But the conflict had impeded and even threatened to subvert that unity,
secular and ecclesiastical, which was the logical aim of the whole of
the papal policy.


_IV.--The Counter Reformation: Second Stage_


Meanwhile, the Protestantism which had threatened to prevail in Poland
had been checked under King Stephen, and under Sigismund III.
Catholicism had been securely re-established, though Protestantism was
not crushed. But this prince, succeeding to the Swedish crown, was
completely defeated in his efforts to obtain a footing for Catholicism,
to which his success would have given an enormous impulse throughout the
north.

In Germany, the ecclesiastical princes, with the skilled aid of the
Jesuits, thoroughly re-established Catholicism in their own realms, in
accordance with the legally recognised principle _cujus regio ejus
religio_. The young Austrian archduke, Ferdinand of Carinthia, a pupil
of the Jesuits, was equally determined in the suppression of
Protestantism within his territories. The "Estates" resisted, refusing
supplies; but the imminent danger from the Turks forced them to yield
the point; while Ferdinand rested on his belief that the Almighty would
not protect people from the heathen while they remained heretical; and
so he gave suppression of heresy precedence over war with the Turk.

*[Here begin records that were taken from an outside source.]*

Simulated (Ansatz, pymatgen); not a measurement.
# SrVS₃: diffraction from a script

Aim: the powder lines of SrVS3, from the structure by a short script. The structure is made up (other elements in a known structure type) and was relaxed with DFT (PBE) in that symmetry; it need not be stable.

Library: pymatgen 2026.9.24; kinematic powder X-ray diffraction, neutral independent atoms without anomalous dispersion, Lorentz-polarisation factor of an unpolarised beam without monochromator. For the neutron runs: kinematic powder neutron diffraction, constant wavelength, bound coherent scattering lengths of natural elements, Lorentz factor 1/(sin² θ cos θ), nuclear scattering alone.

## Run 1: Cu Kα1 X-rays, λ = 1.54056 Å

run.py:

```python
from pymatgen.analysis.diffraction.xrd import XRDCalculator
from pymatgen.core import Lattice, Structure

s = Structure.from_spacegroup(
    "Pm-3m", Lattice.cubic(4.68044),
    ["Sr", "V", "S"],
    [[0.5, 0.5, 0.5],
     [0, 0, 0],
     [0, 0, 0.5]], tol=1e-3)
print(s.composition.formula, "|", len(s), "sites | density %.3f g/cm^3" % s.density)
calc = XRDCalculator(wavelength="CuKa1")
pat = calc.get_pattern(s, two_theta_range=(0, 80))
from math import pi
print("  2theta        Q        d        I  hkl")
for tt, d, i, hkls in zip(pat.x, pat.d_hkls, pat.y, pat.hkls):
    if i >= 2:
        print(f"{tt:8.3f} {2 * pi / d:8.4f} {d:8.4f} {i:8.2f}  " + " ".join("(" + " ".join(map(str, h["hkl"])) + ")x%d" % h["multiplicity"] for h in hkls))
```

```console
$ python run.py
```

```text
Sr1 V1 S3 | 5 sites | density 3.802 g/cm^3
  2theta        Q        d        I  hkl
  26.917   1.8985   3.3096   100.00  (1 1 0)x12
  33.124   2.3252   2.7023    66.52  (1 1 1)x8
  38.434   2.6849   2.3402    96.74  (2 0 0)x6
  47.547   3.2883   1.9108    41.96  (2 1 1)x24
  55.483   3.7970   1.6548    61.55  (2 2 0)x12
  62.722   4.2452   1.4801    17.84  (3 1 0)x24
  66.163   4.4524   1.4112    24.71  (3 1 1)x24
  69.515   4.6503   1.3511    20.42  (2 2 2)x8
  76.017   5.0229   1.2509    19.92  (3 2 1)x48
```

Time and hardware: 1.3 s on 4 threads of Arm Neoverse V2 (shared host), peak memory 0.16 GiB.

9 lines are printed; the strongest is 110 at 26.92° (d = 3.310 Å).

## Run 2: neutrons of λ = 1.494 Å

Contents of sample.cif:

The Emperor Rudolph, in his latter years, pursued a like policy in
Bohemia and Hungary. The aggressiveness of the Catholic movement drove
the Protestant princes to form a union for self-defence, and within the
hereditary Hapsburg dominions the Protestant landholders asserted their
constitutional rights in opposition. Throughout the empire a deadlock
was threatening. In Switzerland the balance of parties was recognised;
the principal question was, which party would become dominant in the
Grisons.

There was far more unity in Catholicism than in Protestantism, with its
cleavage of Lutherans and Calvinists, and numerous subdivisions of the
latter. The Church at this moment stood with monarchism, and the
Catholic princes were able men; half Protestantism was inclined to
republicanism, and the princes were not able men. The Catholic powers,
except France, which was half Protestant, were ranged against the
Protestants; the Protestant powers were not ranged against the
Catholics. The contest began when the Calvinist Elector Palatine
accepted the crown of Bohemia, against the title of Ferdinand of
Carinthia and Austria, who about the same time became emperor.

The early period of the Thirty Years' War thus opened was wholly
favourable to the Catholics. The defeat of the Elector Palatine led to
the Catholicising of Bohemia and Hungary; and also, partly through papal
influence, to the transfer of the Palatinate itself to Bavaria, carrying
the definite preponderance of the Catholics in the central imperial
council. At the same time Catholicism acquired a marked predominance in
France, partly through the defections of Huguenot nobles; was obviously
gaining ground in the Netherlands; and was being treated with much more
leniency by the government in England. And, besides all this, in every
part of the globe the propaganda instituted under Gregory XV. and the
Jesuit missions was spreading Catholic doctrine far and wide.

But the two great branches of the house of Hapsburg, the Spanish and the
German, were actively arrayed on the same side; and the menace of
Hapsburg supremacy was alarming. About the time when Urban VIII.
succeeded Gregory (1623), French policy, guided by Richelieu, was
becoming definitely anti-Spanish, and organised a huge assault on the
Hapsburgs, in conjunction with Protestants, though in France the
Huguenots were quite subordinated. This done, Richelieu found it politic
to retire from the new combination, whereby a powerful impulse was given
to Catholicism.

But Richelieu wished when free to combat the Hapsburgs, and Pope Urban
favoured France, magnified himself as a temporal prince, and was anxious
to check the Hapsburg or Austro-Spanish ascendancy. The opportunity for
alliance with France came, over the incidents connected with the
succession of the French Duc de Nevers to Mantua, just when Richelieu
had obtained complete predominance over the Huguenots. Papal antagonism
to the emperor was becoming obvious, while the emperor regarded himself
as the true champion of the Faith, without much respect to the pope.

In this crisis the Catholic anti-imperialists turned to the only
Protestant force which was not a beaten one--Gustavus Adolphus of
Sweden. Dissatisfaction primarily with the absolutism at which the
emperor and Wallenstein were aiming brought several of the hitherto
imperialist allies over, and Ferdinand at the Diet of Ratisbon was
forced to a change of attitude. The victories of Gustavus brought new
complications; Catholicism altogether was threatened. The long course of
the struggle which ensued need not be followed. The peace of Westphalia,
which ended it, proved that it was impossible for either combatant to
effect a complete conquest; it set a decisive limit to the Catholic
expansion, and to direct religious aggression. The great spiritual
contest had completed its operation.